This week is Catholic Schools Week. And February is Black History Month. This presents us with a great opportunity to explore some issues common to both.
African-Americans and Catholic schools have had a mutually enriching experience in America. But the relationship has not been without its bumps. I’ve chosen a unique microcosm by which to explore this relationship: the education of the French Negroes of Illinois.
Randolph County, Illinois, is situated just east of St. Louis on the bank of the Mississippi River. It is one of Illinois’ first two counties, the other being St. Clair County, just to the north. Randolph County contains such historic towns as Kaskaskia, Sparta, Chester (the county seat), and Prairie du Rocher.
At Prairie du Rocher, the first settlement was Fort Chartres in about 1721. St. Joseph’s Catholic Church was established there about the same time. Then, in 1722, Philip Francois Renault, acting on behalf of King Louis XV, arrived in the area to explore for gold and silver. On his way to the Illinois country, Renault had stopped at Santo Domingo to purchase 500 slaves to do the heavy lifting of his precious metals exploration.
Renault and his expedition spent 20 years looking for gold and silver and finding none. He did however find lead which is still mined to this day in eastern Missouri and Southern Illinois. In 1742, Renault departed the Illinois country and headed back to France. He left behind the slaves and their descendants.
The African-descended people Renault left in the Illinois country were largely Roman Catholic, of course, because of their French cultural orientation.

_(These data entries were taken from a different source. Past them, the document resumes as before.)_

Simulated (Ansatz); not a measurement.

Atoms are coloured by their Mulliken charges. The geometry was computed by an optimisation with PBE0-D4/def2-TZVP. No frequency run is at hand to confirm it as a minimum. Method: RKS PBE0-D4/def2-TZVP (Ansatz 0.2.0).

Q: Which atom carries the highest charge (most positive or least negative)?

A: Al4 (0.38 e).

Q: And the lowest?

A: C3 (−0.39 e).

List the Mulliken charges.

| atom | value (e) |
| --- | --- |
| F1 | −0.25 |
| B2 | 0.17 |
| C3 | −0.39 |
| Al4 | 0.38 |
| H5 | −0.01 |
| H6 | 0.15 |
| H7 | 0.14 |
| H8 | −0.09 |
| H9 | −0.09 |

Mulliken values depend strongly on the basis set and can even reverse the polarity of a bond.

It is said that the black people who lived in Randolph County, Illinois, and Ste. Genevieve County, Missouri, over the next 150 years were descendants of these slaves.
Writing in the local diocesan publication The Messenger in 1984, Father Theodore Siekmann, former pastor of St. Joseph parish at Prairie du Rocher, observed:
Philip Renault and other French Catholics of his day aimed to be humane. They did provide for the basic needs of these people. They respected their dignity as children of God, endowed with immortal souls, and deserving of spiritual care and attention.
One of the regarded values of the French Catholics was education. Unlike the English and Scots-Irish slaveholders in North America, the French Catholics had no issue with educating their slaves. Father Siekmann writes, “the black Catholics in Prairie du Rocher had always attended Mass and received the sacraments along with the white people on an amicable basis. Indeed two of the black girls became Religious sisters, and were a credit to their religious institutes.” These two girls were Emma Micheau and her aunt, Adelaide Francis Micheau, both of whom joined the Oblate Sisters of Providence after a basic education in the Catholic school at Prairie du Rocher. “Addie” became Sister Celestine and Emma was Sister Mary Philomena.
Much of the history of the Catholic school at Prairie du Rocher can be pieced together from Catholic directories, Illinois state documents, oral history provided by the now-elderly last generation of French Negroes to actually reside in Prairie du Rocher, and an exchange of letters between Sister Mary Philomena and a sister of one of the orders which taught at the school.
One very useful source is the Sadlier’s Catholic Directory, Almanac and Ordo (an “ordo” is “a list of offices and feasts of the Roman Catholic Church for each day of the year.” http://www.merriam-webster.com/dictionary/ordo).
Sadlier’s tells us that from 1870 to about 1896, the Catholic school-age population in Prairie du Rocher fluctuated between 75 students in 1870 to a peak of 150 pupils in 1896. Sadlier’s also indicates that during most of this period, the church and the school in Prairie du Rocher were under the jurisdiction of the Diocese of Alton, Illinois. In 1887, the Diocese of Belleville was established and Catholic institutions in Randolph County came within its jurisdiction.
According to Sadlier’s, during most of this time, the instruction was conducted by a “secular” teacher. In 1896, however, the Sisters of St. Dominic began to lead the instruction at the school in Prairie du Rocher.